I have to share it now as we are now into December and there are so many holiday parties and if you are hosting one or going to one and need to bring something are probably already planning it out in your head. In past years I would have had our whole Christmas menu planned out. From what we were serving for our large Christmas Eve dinner we host, Christmas morning brunch for our family, my parents who stay with us, and my grandmother (who also stays when she is able but is always here), and what we are bringing to the in-laws if we are going there or serving for ourselves or us and some extended family on Christmas night. That all changed last year with our remodel that had our whole main level torn apart until a week and a half before Christmas. It was such a different year in that I should have been so stressed but I was just in a well if we eat dinner on the floor we eat dinner on the floor mood.

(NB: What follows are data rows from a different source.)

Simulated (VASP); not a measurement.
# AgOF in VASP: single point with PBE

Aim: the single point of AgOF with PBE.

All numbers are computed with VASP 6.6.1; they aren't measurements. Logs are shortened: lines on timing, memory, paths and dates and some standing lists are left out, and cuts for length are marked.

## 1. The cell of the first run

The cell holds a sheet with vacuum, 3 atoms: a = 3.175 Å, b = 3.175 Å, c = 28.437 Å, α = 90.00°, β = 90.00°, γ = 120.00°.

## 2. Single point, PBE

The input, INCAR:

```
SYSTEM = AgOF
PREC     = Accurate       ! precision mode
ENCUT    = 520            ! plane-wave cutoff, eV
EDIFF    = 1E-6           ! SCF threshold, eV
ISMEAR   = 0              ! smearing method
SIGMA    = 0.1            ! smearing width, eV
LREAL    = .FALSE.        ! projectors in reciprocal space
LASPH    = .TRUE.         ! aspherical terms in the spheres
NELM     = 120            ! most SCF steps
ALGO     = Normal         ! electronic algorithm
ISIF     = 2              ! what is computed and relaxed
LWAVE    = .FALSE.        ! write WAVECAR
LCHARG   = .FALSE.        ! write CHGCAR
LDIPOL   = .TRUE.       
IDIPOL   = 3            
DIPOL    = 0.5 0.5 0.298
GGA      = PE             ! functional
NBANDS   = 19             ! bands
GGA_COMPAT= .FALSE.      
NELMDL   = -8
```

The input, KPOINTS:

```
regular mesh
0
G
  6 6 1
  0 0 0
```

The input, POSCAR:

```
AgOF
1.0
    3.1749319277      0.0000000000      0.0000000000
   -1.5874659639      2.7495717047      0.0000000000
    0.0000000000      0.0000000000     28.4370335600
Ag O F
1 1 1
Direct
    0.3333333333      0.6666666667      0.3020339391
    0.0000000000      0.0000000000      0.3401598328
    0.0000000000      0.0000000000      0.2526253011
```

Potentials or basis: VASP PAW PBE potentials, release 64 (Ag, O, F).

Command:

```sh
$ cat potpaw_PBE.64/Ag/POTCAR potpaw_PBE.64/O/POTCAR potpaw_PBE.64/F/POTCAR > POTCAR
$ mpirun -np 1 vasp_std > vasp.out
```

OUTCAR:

Vegan cheesecakes like this are one of my go to desserts for get togethers or taking to a party as everyone can enjoy them as they are dairy free, gluten free, and vegan so everyone can enjoy them. With the exception of someone with nut allergies which we don’t have any friends or family with. We have many friends and family who are dairy free, gluten free, vegan, vegetarian, or paleo. Everyone seems to enjoy them, there are still favorites though like my Raw Chocolate Mocha Cake. I thought about making this one more like that but I loved the colors in the layers this would have and would really make the Cranberry Cherry Topping pop! This is something I would serve Christmas night or bring to a family Christmas gathering. Otherwise it’s all about the cookies! Christmas Eve we have a whole spread of cookies my mom and I make, Brandy Alexanders for the adults that my uncle makes, and a dessert my uncle brings that I always loved as a kid my aunt made before she past and he still makes it for me every year. He makes 2 pans, one to put out and one for me that I wouldn’t eat for dessert but for breakfast the day after Christmas.
I had also thought about make this into little bites size cheesecakes in a mini muffin tin but they aren’t something that would be buffet friendly and could sit out unfortunately.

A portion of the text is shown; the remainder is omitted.